“I know where you live – where Satan has his throne. Yet you remain true to my name. You did not renounce your faith in me, even in the days of Antipas, my faithful witness, who was put to death in your city – where Satan lives.” (Rev.2:13)
“After this I looked and there before me was a door standing open in heaven …and there before me was a throne in heaven with someone sitting on it.” (Rev.4:1-2)
I am currently on sabbatical leave from my church and experiencing the rare opportunity to sit in a pew rather than a pulpit for a season. I’m enjoying the evening series at Hamilton Baptist Church where Simon Fraser and Jonathan Davie have been preaching themes from the letters to the seven churches in the Book of Revelation. Last Sunday Simon coined a wonderful phrase describing the experience of the church at Pergamum as: “A church with the same postcode as Satan that was still shining with the gospel.”

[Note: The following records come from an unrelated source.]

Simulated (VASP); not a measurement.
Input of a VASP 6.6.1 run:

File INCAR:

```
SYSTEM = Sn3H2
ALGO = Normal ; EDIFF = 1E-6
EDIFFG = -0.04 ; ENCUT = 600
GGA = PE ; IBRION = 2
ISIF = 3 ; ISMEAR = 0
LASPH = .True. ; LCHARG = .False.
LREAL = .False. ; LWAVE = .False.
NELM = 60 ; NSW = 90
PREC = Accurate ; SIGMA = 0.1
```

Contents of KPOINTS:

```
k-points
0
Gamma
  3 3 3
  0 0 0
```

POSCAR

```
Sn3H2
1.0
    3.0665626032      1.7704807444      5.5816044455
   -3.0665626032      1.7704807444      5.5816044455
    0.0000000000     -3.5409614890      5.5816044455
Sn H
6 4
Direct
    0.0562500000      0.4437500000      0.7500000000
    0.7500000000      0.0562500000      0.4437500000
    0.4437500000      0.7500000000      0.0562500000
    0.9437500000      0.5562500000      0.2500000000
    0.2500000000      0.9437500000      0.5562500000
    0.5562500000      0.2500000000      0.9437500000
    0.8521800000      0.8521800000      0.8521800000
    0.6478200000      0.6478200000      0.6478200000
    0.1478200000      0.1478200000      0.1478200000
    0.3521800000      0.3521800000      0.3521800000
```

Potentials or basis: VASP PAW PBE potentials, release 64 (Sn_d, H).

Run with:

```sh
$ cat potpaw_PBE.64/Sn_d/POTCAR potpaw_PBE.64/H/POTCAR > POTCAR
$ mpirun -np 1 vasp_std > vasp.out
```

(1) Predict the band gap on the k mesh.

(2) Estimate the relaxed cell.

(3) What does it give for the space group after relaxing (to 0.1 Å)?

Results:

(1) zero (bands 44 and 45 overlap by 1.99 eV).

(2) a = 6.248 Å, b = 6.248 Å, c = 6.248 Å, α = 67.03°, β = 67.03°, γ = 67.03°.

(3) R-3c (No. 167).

The first part of that sentence graphically captures the common experience of so many of God’s people at this time. We increasingly find ourselves sharing our once-peaceful postcodes with evil. Perhaps the racism, bigotry, polarisation, divisiveness, hatred, violence, and mistrust were always there under the surface but now they seem to be rampant and ascendant in so many communities. And that’s where the second part of Simon’s sentence becomes so precious. The church at Pergamum lived “where Satan has his throne” (Rev.2:13) and yet they were “still shining with the gospel.” They hadn’t given up. They hadn’t moved out. They hadn’t been absorbed. They hadn’t compromised. They hadn’t faded into insignificance. They hadn’t hidden away. They hadn’t kept their heads down or looked away.
The church at Pergamum challenges us to hold fast and to keep “shining with the gospel”: to look above and beyond Satan’s throne to the One enthroned in heaven (Rev.4:1-2). At some point, did Antipas ask himself was it worth it to challenge the evil in his own postcode? He paid the ultimate price but gained the ultimate prize and those at Pergamum with ears to hear and eyes to see, who had their gaze fixed on a higher throne (Rev.4:1-2), might have caught a glimpse of a familiar face in the crowd before that higher throne (Rev.7:9-17).
May we too find the courage to “shine with the gospel” where we live.